Guide to Saturnia in Tuscany: Italy’s most popular hot springs

9 Gen, 2020

In recent years, the thermal district of Saturnia in Tuscany, Italy, has become the target of intense international tourism, as has Tuscany in general. It’s not so common to witness such a delicate view of natural pools of bright travertine marble thrusting out from the slope of a green hill. The water of the Saturnia hot spring pours out from the top of the hill, gathers in a stream and ultimately crashes down in a group of waterfalls, spilling into the marble pools that you’ve seen on the postcard. The place resembles Pamukkale in Turkey, which is a UNESCO Heritage Site too, but the thermal pools in Saturnia are much smaller. There’s a chance that you are disappointed if you visit here expecting to have a secluded thermal bath. Instead, your trip to Saturnia might result in a communal experience. This won’t take away any of the uniqueness and beauty of the “Cascate del Mulino,” as locals call it. For a wider choice of hot springs in central Italy, also check out the lesser known thermal baths near Rome. Let’s now dive into some essential information to plan your trip to the Saturnia hot springs. 

Best time of the year to visit Saturnia, Tuscany, Italy

The flow of tourism in Saturnia is at its peak in the summer, from May to October, and especially after sunset. However, you’re going to find travelers enjoying the pools also at the coldest time of the year during January and February. If you get there by sunrise, you won’t find as many people as in other parts of the day, and the atmosphere will be quieter and mystical.

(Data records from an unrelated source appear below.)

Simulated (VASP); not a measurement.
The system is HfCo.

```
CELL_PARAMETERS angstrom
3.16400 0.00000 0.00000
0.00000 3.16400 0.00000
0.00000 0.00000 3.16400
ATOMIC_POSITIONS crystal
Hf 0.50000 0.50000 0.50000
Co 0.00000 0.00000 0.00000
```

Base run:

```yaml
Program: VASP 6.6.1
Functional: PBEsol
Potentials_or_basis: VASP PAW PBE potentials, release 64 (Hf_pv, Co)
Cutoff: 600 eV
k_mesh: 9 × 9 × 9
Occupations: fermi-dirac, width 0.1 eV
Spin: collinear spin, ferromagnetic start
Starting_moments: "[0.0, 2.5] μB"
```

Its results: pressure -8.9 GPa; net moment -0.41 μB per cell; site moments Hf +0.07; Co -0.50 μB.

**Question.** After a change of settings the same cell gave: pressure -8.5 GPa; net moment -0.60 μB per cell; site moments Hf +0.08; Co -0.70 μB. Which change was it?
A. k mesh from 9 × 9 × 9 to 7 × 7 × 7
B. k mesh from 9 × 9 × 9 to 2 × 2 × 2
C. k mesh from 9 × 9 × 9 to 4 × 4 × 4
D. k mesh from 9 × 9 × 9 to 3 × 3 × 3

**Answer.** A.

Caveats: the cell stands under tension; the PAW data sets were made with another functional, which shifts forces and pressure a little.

6 tips for having a memorable experience at the Saturnia hot springs

1.

The first and foremost recommendation for visiting the public thermal pools in Saturnia is to wear aqua shoes or sandals. Even if the bottom of the pools is smooth travertine marble, you never know what the stream has brought down from the hills. 

2.

This is a wild natural place, barely managed by public services. After big storms, there might be mud, stones, or vegetation. Something that you don’t want to do is to visit the site when the weather is bad. 

3.

Furthermore, when the place is packed, you will want to go from one little pool to another and find the right place for yourself and your family, and this is when your aqua shoes will come in very handy. 

4.

There’s a coffee shop 50 m from the pools, open 24h, where you can have meals or snacks at reasonable prices or use the restrooms for free. The adjacent parking is free as well. 

5.

One thing to keep in mind before going to have your relaxing bath is that there isn’t any place to put your personal items (towels, bags, car keys). At night it is quite dark and thefts are frequently reported, especially regarding items in the cars parked in the public parking. What should you do? 

6.

Most people keep their bags on the ground right by the pools and at night leave at home their phones and other technology. Another tip is that if you climb back up the stream, you will find more pools, and these are less crowded than the ones at the bottom.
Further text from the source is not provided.